FAMILY CAN MAKE A DIFFERENCE
Jacky
Jacky was just 23 and beaten down when she came to House of Hope last spring. She had grown up in Orange County, an only child with loving parents. Despite the trappings of a good childhood and family, her story is a familiar one of manipulation, denial, increasing drug and alcohol use, and repeated failed attempts at sobriety.
At 13, Jacky started using pot. Feeling peer pressure in high school led her to hard drugs and drinking, selling weed, and finally expulsion. She moved to the Bay Area where her addiction took off. Because she couldn’t hold down school or part-time jobs, her parents suspected continuing drug use and insisted she move back home. They all agreed if she stayed clean, stayed in school, and worked, she could live at her parents’ house. But Jacky started using again. She convinced her parents her issues were psychological, not drugs.
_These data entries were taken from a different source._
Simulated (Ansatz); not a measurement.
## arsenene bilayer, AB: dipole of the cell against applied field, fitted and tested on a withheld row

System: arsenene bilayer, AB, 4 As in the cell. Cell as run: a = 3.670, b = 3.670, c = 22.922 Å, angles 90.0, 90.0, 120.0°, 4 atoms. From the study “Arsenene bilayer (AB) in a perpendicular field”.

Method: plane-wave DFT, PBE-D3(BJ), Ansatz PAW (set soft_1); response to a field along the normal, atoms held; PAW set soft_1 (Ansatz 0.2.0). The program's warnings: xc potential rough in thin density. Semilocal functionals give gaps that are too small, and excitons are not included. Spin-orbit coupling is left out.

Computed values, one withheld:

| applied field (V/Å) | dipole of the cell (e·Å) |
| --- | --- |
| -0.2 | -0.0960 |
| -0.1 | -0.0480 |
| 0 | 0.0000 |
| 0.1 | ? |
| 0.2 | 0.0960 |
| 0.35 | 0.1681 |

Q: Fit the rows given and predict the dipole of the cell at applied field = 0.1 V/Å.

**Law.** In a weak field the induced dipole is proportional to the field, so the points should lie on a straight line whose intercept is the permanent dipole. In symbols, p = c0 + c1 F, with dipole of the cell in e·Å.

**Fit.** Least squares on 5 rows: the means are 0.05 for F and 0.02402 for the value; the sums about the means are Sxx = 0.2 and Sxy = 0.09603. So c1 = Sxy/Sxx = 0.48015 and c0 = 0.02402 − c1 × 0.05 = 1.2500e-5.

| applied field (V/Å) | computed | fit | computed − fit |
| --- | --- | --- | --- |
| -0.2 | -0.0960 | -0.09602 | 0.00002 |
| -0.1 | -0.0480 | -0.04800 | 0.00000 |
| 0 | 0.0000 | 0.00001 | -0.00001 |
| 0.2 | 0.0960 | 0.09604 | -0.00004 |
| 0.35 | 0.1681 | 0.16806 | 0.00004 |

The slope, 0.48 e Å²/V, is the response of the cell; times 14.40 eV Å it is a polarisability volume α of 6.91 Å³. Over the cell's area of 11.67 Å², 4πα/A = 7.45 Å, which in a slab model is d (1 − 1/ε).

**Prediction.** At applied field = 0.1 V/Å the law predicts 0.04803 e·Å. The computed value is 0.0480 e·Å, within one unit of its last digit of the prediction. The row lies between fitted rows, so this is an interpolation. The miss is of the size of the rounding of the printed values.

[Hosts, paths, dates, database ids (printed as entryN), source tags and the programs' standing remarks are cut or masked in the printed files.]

One night her father found her in bed with a needle in her arm. Her parents had had enough. They helped her find an outpatient treatment program, but she was discharged early because she tested unclean.
During another try at outpatient, a counselor recommended residential treatment at House of Hope and Jacky’s mom, Kim, looked it up online. Following her interview, Jacky agreed to enter the House even though she was very nervous for it brought back all those adolescent fears of not fitting in. Everyone at the House seemed so happy, which initially freaked her out. Working the program did not come easily to Jacky, but after two months she began to feel a change and started to take the program more seriously. She recognized that her druggie friends on the outside were stuck and she knew that she didn’t want to live that way anymore.
In Process Group and Family Night, she found she could open up to let the women at the House and her parents in. The walls were coming down and she could grow and relearn to love. She has taken on meaningful projects and plans to go back to school.
Today, she attributes her growth to the program at House of Hope. “If it worked for me, it could work for anybody.”
Kim
A recovering alcoholic, Kim knew the dangers of addiction and feared for her daughter, Jacky. “It’s so hard when it’s your own child.” She wanted to believe Jacky when she said that the problem was mental health issues not drugs, but Jacky kept testing dirty even after the first intensive outpatient program. Kim was scared – scared to believe the truth and scared to give her daughter an ultimatum.
When Jacky moved into House of Hope, Kim knew it was the right place, a strong 90-day program “where women save other women.” At Family Night, Kim and her husband could listen to their daughter, praise her, and let her know how frightening it had been for them as parents. As she sees Jacky growing stronger and stronger, she urges her to “stay, stay, stay,” not rush on with her life, but follow what she has learned at House of Hope.